Church v. Northern Central Railway

45 Pa. 339 | Pa. | 1863

The opinion of the court was delivered,

by

THOMPSON, J.

On the 29th of August 1859, the plaintiff in error petitioned the Court of Common Pleas of Cumberland county, for the appointment of viewers under the provisions of the Act of 19th February 1849, to assess the damages alleged to have been done her by the company, in the location and construction of their road, in her individual right as “ owner,” as she claims in her petition, of the one-third part of the land described; and also to the estate and property which, in her lifetime, belonged to her daughter Mary V. Church, deceased, and for which she was administratrix, described as being one-fifth of the lands. On the same day the court granted the prayer of the petitioner, appointed viewers, and issued an order for their meeting on the premises on a day named therein. In pursuance of the order, the viewers met, and, after one or more adjournments, assessed damages in favour of the petitioner in the sum of $1000. The report was filed on the 14th November 1859, to which exceptions were filed on the 22d of the same month.

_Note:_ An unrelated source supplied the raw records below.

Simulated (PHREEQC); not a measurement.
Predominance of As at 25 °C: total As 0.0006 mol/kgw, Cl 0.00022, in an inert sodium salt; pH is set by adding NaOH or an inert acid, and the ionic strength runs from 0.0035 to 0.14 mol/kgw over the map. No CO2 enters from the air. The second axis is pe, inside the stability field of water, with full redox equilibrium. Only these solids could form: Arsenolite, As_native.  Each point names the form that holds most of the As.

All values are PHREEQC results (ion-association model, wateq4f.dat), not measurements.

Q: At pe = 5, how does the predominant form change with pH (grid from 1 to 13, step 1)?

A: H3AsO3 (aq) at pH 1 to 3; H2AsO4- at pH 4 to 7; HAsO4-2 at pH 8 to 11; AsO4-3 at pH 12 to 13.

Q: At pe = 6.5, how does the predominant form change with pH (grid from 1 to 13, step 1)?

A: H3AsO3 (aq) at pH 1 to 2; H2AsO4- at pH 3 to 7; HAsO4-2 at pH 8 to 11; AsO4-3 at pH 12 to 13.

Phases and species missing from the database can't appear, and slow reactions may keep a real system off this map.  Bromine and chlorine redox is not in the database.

The substance of these exceptions was, that the petitioner had no such title to the premises in her own right, as set forth in her petition; that she was not the “ owner” of one-third of the lands described, and that her daughter was not in her lifetime the owner of the one-fifth of the premises described, and that therefore these titles were erroneously set forth in the application for the view to assess damages done thereon. After argument, and on the 20th August 1861, the court being of opinion with the exceptants, set aside the whole proceedings at the costs of the petitioner; whereupon she sued out this certiorari.

It is contended by the counsel for the plaintiff in error, that the action of the court below was erroneous, and that the only remedy for errors not appearing on the face of the proceedings, was by appeal under the Act of 27th April 1855, which provides for an'appeal in proceedings thereafter instituted under the Act of 19 th February 1849, and that the quantum of title in the petitioner could only appear by evidence dehors the record. It is difficult to see how this can be successfully gainsayed. The Act of Assembly, and the practice under it, requires only that the petitioner set forth that he or she is the owner of the premises alleged to be injured, as was done here. We think that if the *342party against whom the application is made, does not, at the time of the application for the appointment of viewers, object to the quantum of interest or title set forth by the petitioner, he is concluded as to that matter, unless there is a special right of inquiry into it given by statute, or he takes an appeal, when the trial being according to the forms of the common law, the whole case will be passed upon de novo, and can be fully brought up for review if deemed expedient. When a court acts summarily, and sets aside proceedings on evidence dehors the record, the ground of decision cannot be legally known to an appellate court, for no bill of exceptions is allowable in such a case: 7 Harris 363; 9 Id. 105. In such circumstances it cannot be known whether the judgment pronounced was sound or otherwise, judicial or arbitrary. The maxim “ omnia presumuntur rite esse acta” is applicable to the judgments of courts; but it ordinarily applies to matters of form and order, which often are, if not always, the guardian of rights as well as principles. Here there is no presumption of law sufficient in itself to sustain the court in setting aside these proceedings, and no exhibition of evidence of which we can legally take notice, authorizing it. The proceedings including the report being regular on their face, and there being nothing legally impeaching them, it was error to set them aside. The remedy in such a case was, and perhaps is, by appeal.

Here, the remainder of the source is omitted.